By pa360, Jan 23 2015 01:42PM
A barrel of oil is currently trading anywhere between about $45 and $48. This is a sharp contrast to seven months ago when the same commodity was trading at about $110. For those economies heavily reliant on oil revenues, the plummeting price of the commodity is disastrous news. But what does the price of a barrel of oil and the over-reliance of nation states on that product have to do with believernomics? Well it has to do with balance and the need to ensure that your economy is in balance and not out of balance.
Let me explain further, using three examples.

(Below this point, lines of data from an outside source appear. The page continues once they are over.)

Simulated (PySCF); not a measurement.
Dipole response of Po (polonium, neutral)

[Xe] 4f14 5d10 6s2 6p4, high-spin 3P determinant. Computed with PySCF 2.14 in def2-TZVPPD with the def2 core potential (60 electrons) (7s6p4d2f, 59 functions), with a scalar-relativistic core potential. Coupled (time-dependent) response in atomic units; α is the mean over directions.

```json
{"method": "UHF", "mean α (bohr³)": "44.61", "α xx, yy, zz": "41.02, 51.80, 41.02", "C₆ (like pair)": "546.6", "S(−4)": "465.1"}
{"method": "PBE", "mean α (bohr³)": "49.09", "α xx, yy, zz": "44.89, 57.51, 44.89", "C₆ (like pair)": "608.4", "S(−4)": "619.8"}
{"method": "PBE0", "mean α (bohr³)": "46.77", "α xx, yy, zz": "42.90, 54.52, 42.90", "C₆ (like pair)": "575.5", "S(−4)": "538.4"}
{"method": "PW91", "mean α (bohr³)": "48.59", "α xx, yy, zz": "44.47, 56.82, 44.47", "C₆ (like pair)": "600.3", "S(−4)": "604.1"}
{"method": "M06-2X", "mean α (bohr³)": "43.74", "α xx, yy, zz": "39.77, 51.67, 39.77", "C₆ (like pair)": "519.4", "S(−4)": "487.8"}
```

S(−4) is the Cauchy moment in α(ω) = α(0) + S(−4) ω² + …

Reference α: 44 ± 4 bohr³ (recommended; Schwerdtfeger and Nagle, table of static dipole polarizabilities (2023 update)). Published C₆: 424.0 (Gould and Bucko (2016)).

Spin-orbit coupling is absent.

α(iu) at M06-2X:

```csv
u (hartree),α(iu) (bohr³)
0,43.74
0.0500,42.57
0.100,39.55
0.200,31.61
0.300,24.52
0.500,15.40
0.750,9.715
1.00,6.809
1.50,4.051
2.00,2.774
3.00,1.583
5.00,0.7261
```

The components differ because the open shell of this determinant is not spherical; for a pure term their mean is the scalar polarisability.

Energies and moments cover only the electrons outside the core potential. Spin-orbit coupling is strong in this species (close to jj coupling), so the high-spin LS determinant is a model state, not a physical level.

First, an economy is out of balance if it becomes over-exposed to risk. This over-exposure, which increases vulnerability, can happen for a number of reasons. It may, occur if an economy is over-reliant on a particular product or activity. During the good times this might be ok, but what happens if the market becomes volatile? In such a situation a lack of diversity will increase an economy's exposure to the shocks brought about when market conditions change. The earlier example of the falling price of oil is a case in point.
Second, an economy is out of balance if it is over-reliant on imports (which create deficit and debt) as opposed to exports (which generate revenue and income). In a situation where the value of your imports exceeds the value of your exports you have a trade deficit. In economics as in life, deficits are usually bad and surpluses are usually good.
Third, an economy is out of balance if those who it supports cannot live within their means. This situation occurs when outgoings (expenditure) exceed incomings (revenue) and is further exacerbated when spending is fuelled by unsustainable levels of borrowing. There is a simple rule of thumb here that if you spend more than you earn, you will end up in debt. You cannot live a champagne lifestyle on a beer budget.
Each one of these scenarios is applicable to your personal economy. If you are over-reliant on a particular skill or talent, you will be over-exposed to risk during times of uncertainty. However, by diversifying your skills base you will increase your business resilience and mitigate risks associated with market volatility. Likewise if you expect more than you give then you are basing your economy on a dependency culture that will lead to learned helplessness. Similarly, if your appetite for consumption is greater than the strength of your brand, you will become over-reliant on good-will for lines of 'credit' to which you are not entitled. This will not be the case if you have significant 'capital reserves' of trust and influence to draw upon.